Exercise 1.1: Environment Setup (30 min)

# Verify CUDA installation
nvcc --version
nvidia-smi
 
# Compile and run deviceQuery sample
cd /usr/local/cuda/samples/1_Utilities/deviceQuery
make
./deviceQuery

Goal: Confirm working CUDA environment and understand GPU specifications

Exercise 1.2: Hello CUDA (45 min)

File: hello_cuda.cu

#include <cuda_runtime.h>
#include <stdio.h>
 
__global__ void helloFromGPU() {
    printf("Hello from GPU thread %d in block %d\n", 
           threadIdx.x, blockIdx.x);
}
 
int main() {
    printf("Hello from CPU\n");
    helloFromGPU<<<2, 4>>>();
    cudaDeviceSynchronize();
    return 0;
}

Task: Modify to use different grid/block configurations and observe output patterns Goal: Understand basic kernel launch syntax and thread indexing

Exercise 1.3: GPU Memory Investigation (30 min)

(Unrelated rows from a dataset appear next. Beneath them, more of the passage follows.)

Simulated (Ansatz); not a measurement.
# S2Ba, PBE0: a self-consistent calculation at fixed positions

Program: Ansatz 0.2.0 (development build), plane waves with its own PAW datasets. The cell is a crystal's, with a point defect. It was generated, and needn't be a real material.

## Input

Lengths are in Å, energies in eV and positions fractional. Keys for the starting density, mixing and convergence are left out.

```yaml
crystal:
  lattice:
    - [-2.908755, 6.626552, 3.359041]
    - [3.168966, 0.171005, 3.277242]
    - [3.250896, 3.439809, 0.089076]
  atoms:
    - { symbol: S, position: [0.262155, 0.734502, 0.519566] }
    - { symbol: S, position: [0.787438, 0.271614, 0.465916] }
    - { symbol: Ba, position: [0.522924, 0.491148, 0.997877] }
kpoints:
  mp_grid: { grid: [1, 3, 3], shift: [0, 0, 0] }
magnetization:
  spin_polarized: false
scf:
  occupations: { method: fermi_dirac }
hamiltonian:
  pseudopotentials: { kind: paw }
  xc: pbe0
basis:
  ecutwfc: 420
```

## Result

Task: Use deviceQuery output to answer:

  • What is your GPU’s compute capability?
  • How much global memory does it have?
  • How many multiprocessors?
  • What is the maximum threads per block?

Goal: Connect hardware specifications to programming limitations


Week 2: CUDA Fundamentals - Memory & Kernels

📚 Required Readings & Videos (4-5 hours)

  1. CUDA Programming Guide - Chapter 2 (1.5 hours)
  2. CUDA Memory Management (45 min)
  3. FreeCodeCamp CUDA Course - Hours 2-4 (2 hours)
  4. Understanding CUDA Grid and Block Dimensions (30 min)

🎯 What You Should Learn

  • Thread Hierarchy: Grids, blocks, threads, and their indexing
  • Memory Management: cudaMalloc, cudaMemcpy, cudaFree
  • Kernel Syntax: __global__, __device__, __host__ qualifiers
  • Error Handling: cudaError_t and proper error checking

💬 Discussion Points for Group Meeting

  1. “Why is the thread hierarchy organized as grid→block→thread instead of a flat structure?”
  2. “What are the advantages and disadvantages of explicit memory management?”
  3. “How do we determine optimal grid and block dimensions for a given problem?”
  4. “What patterns do you see between problem decomposition and CUDA threading model?”

🛠️ Exercises

Exercise 2.1: Vector Addition (ECE408 MP0 Style) (90 min)

File: vector_add.cu

#include <cuda_runtime.h>
#include <stdio.h>
#include <stdlib.h>
 
__global__ void vectorAdd(float *A, float *B, float *C, int N) {
    // TODO: Implement parallel vector addition
    // Each thread should compute one element
}
 
int main() {
    int N = 10000;
    size_t size = N * sizeof(float);
    
    // TODO: Allocate host memory
    // TODO: Initialize input arrays
    // TODO: Allocate device memory
    // TODO: Copy input data to device
    // TODO: Launch kernel
    // TODO: Copy result back to host
    // TODO: Verify result and cleanup
    
    return 0;
}

Tasks:

  1. Complete the implementation
  2. Add proper error checking
  3. Test with different vector sizes (1K, 10K, 1M elements)
  4. Experiment with different block sizes (32, 128, 256, 512)

Goal: Master basic CUDA workflow and understand performance implications

Exercise 2.2: Matrix Addition (60 min)

Task: Extend vector addition to 2D matrices using 2D grid/block configuration

__global__ void matrixAdd(float *A, float *B, float *C, int rows, int cols) {
    int row = blockIdx.y * blockDim.y + threadIdx.y;
    int col = blockIdx.x * blockDim.x + threadIdx.x;
    // TODO: Complete implementation with bounds checking
}

Goal: Understand 2D indexing and bounds checking

Exercise 2.3: Memory Transfer Timing (45 min)

Task: Measure and compare:

  • CPU computation time
  • GPU computation time (kernel only)
  • GPU total time (including memory transfers)
  • Memory transfer time (host↔device)

Goal: Understand when GPU acceleration is beneficial


Week 3: Introduction to Triton

📚 Required Readings & Videos (4-5 hours)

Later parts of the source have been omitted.